I looked into this issue. I found a few things:
The HDFS socket cache is too small by default and times out too quickly. Its default size is 16, but HBase seems to be opening many more connections to the DN than that. In this situation, sockets must inevitably be opened and then discarded, leading to sockets in CLOSE_WAIT.
When you use positional read (aka pread), we grab a socket from the cache, read from it, and then immediately put it back. When you seek and then call read, we don't put the socket back at the end. The assumption behind the normal read method is that you are probably going to call read again, so it holds on to the socket until something else comes up (such as closing the stream). In many scenarios, this can lead to seek+read generating more sockets in CLOSE_WAIT than pread.

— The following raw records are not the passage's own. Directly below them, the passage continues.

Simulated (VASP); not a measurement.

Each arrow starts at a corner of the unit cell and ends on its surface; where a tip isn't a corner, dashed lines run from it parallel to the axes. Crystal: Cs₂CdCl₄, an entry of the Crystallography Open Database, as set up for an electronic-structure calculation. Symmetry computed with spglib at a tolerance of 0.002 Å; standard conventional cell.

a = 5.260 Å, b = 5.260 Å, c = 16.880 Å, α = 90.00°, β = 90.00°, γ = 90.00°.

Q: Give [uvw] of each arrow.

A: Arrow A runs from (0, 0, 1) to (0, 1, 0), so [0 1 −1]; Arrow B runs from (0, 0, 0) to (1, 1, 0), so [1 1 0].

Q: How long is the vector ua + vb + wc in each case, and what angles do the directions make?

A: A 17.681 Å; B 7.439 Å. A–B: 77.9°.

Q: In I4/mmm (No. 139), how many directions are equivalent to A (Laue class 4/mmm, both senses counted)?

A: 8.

I don't think we want to alter this HDFS behavior, since it's helpful in the case that you're reading through the entire file from start to finish-- which many HDFS clients do. It allows us to make certain optimizations such as reading a few kilobytes at a time, even if the user only asks for a few bytes at a time. These optimizations are unavailable with pread because it creates a new BlockReader each time.
So as far as recommendations for HBase go:
- use short-circuit reads whenever possible, since in many cases you can avoid needing a socket at all and just reuse the same file descriptor
- set the socket cache to a bigger size and adjust the timeouts to be longer (I may explore changing the defaults in HDFS...)
- if you are going to keep files open for a while and random read, use pread, never seek+read.